As Treasury secretary, Paulson oversaw a $700 billion government-funded bailout of U.S. financial institutions that were seen as "too big to fail" in the global financial crisis.

Paulson, who is also a former chairman and CEO of Goldman Sachs, added that China needed to move faster to promote competition.

"Competition is about opening up to the private sector, which is the future, and it's about putting the state-owned enterprises on a level playing field," said Paulson,, who earlier this decade founded the independent think tank Paulson Institute promoting sustainable and environmental projects. "There's clearly room to move faster."

Last year, China issued guidance on reforming often-inefficient state enterprises, such as introducing mixed public-private ownership as well as pushing for mergers and share sales, but the market isn't always certain of progress on this front.



Yuan currency China
At least one China risk seems to be fading


Paulson's comments come as China's policymakers have faced sharp criticism after what appeared to be a ham-fisted approach to managing recent months' volatility in its currency and stock markets.

But Paulson noted that reforms of state-owned enterprises face a lot of pressure from vested interests even as they remain important for China's market.

"When I say where is the new growth going to come from, it's got to come from the private sector and the magic I think is letting the private sector in areas where they are at a disadvantage because they're dealing with inefficient oligopolies and monopolies," he said.

China's economic growth rate slowed to a 25-year low of 6.9 percent in 2015, as the world's second-largest economy continues to shift away from its manufacturing roots.

"They need to move away from the past growth drivers, overreliance on investment. And I'm pleased that they're doing that. They're allowing their economy to slow down. That's a positive," Paulson said.

That slowdown has spurred renewed fears of a hard-landing for China's economy. But Paulson said that the risks can be manageable.

"To put it in perspective: this is an economy that's still growing at over 6 percent," he said. "The biggest risks for China, and by extension the rest of the world, are still in in the future, and they can be avoided if China does the right things now and if China speeds up reform."
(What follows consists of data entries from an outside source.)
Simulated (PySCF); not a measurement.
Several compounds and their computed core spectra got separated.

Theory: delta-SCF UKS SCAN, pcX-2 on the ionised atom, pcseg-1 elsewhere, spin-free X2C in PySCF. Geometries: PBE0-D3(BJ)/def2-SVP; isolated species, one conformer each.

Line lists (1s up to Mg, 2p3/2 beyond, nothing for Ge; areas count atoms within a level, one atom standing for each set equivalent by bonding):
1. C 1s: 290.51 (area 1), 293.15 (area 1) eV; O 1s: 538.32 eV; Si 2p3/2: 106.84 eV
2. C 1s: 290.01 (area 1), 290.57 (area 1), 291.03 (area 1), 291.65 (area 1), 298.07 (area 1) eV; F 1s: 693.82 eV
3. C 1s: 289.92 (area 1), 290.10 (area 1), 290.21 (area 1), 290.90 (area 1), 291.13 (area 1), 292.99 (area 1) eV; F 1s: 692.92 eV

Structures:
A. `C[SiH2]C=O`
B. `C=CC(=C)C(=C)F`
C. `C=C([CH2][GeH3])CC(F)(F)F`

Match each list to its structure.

Paulson also had praise for China adding green financing to the agenda for the G-20 meetings of finance ministers and central bankers in Shanghai; the two-day meeting kicked off Friday.

While Paulson was positive that the U.N. summit on world climate change in Paris last year resulted in countries setting targets on combatting climate change and reducing carbon emissions, he didn't think it would be enough.

"Governments don't have the money. That's the bad news. The good news is the technologies are available and there's a lot of private capital so governments need to create the conditions to marshal private capital to roll out these technologies," Paulson said. "That's the magic of this green finance and China has been taking a lead."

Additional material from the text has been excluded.